It is the personal way your head, ears and shoulders reshape a sound before it reaches your eardrum, which tells your brain where the sound is.
A sound from an angle hits the near ear first and louder, the pinna notches its highs, and the brain reads that personal fingerprint as a direction.
What it is
The unique tone-colour fingerprint your ear flaps, head and shoulders stamp on a sound so your brain knows its direction.
Key facts
HRTF = Head-Related Transfer Function: the filter (frequency + time changes) from sound source to eardrum for each direction.
Speed of sound in air ~343 m/s at 20 degC (about 1235 km/h).
ITD = Interaural Time Difference: max ~0.6-0.65 ms; sound hits the near ear first. Dominant cue below ~1.5 kHz.
ILD = Interaural Level Difference: head shadows the far ear, up to ~20 dB at high frequencies. Dominant cue above ~1.5-2 kHz.
Duplex theory (Lord Rayleigh, 1907): low freqs located by ITD, high freqs by ILD.
Average adult head ~17.5 cm ear-to-ear; that ~21.5 cm extra path sets the ~0.65 ms max ITD.
Pinna (ear flap) notches/peaks live ~4-16 kHz; these spectral cues give UP/DOWN and FRONT/BACK.
Cone of confusion: ITD/ILD alone can't tell front from back or up from down. Pinna cues + small head turns resolve it.
Wavelength: lambda = c / f. At 343 m/s, 1 kHz = 0.343 m, so a ~17.5 cm head only shadows well above ~1 kHz.

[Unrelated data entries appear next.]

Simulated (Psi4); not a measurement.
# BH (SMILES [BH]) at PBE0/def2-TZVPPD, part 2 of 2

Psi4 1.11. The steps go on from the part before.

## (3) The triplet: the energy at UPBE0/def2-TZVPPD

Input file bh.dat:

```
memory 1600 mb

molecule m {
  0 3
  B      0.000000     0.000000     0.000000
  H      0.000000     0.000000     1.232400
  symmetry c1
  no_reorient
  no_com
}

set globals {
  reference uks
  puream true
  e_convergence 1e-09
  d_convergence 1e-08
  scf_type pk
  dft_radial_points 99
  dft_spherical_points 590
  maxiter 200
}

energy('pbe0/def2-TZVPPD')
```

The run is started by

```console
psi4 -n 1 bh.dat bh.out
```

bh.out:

HRTFs are personal: ears differ like fingerprints, so generic HRTFs cause front-back errors and 'in-head' sound.
How it works
Sound leaves a source at an angle (azimuth = left/right, elevation = up/down).
It reaches the near ear first and louder; the head shadows the far ear (ITD + ILD).
Your pinna folds reflect and notch the high frequencies based on the up/down/front/back angle.
Shoulders and torso add a second, slightly delayed reflection.
The eardrum gets the filtered version; the brain compares both ears + the spectral notches.
Brain matches that fingerprint to a learned direction = you 'hear' where it is.
Real examples
Closing one eye and ear: you can still point at a clap because of ITD/ILD between your ears.
Binaural 'virtual barbershop' recordings made with a dummy head (e.g. KEMAR) make scissors feel like they circle your real head.
Apple/Dolby head-tracked 'Spatialized' audio applies an HRTF so dialogue stays locked to the screen as you turn.
Gaming headsets (Dolby Atmos for Headphones, DTS) fake rear/overhead enemies through HRTF filtering of stereo cans.
A sound directly behind vs in front can fool you (cone of confusion) until you tilt your head.
How it helps in live sound
For headphone monitor mixes / IEMs, an HRTF/binaural plugin (Waves Nx, dSONIQ Realphones) makes cans feel like real speakers, reducing ear fatigue.
Dummy-head (binaural) capture for immersive content must be played on HEADPHONES, not a PA, or the cues collapse.
On a real PA you cannot deliver HRTF height cues by EQ; for true height use actual overhead/immersive arrays (L-ISA, d&b Soundscape).
Personalise where possible: generic HRTFs cause front-back flips, so let critical listeners pick a profile or measure their own.
Head-tracking is mandatory for convincing 3D over headphones; without it the scene rotates with the listener and breaks.
Mind the cone of confusion in show design: a single rear effect can read as front, so add motion or a visual cue to lock it.
Everyday analogy
Like recognising who is knocking by the exact muffled sound through your own front door versus your window, your brain reads a sound's direction from the personal way your ears and head colour it.
Watch out
Myth: surround headphones have tiny extra speakers for each channel. Reality: they have 2 drivers and an HRTF DSP filter that fakes direction by reshaping the sound like your ears would.
Fun fact
Your brain re-learns your HRTF if your ears change shape: in studies, people fitted with ear moulds lost up/down localisation, then re-learned it within weeks, and kept BOTH the old and new maps.
Key takeaways
HRTF = the personal direction-filter of your head, ears and shoulders.
Two ears give left/right (ITD below 1.5 kHz, ILD above); pinna gives up/down and front/back.
Max ear-to-ear time gap is only ~0.65 ms, yet that is enough to point at a sound.
3D headphone audio is just HRTF maths faking the cues your real ears would make.
Generic HRTFs cause errors; personal HRTFs + head-tracking make it convincing.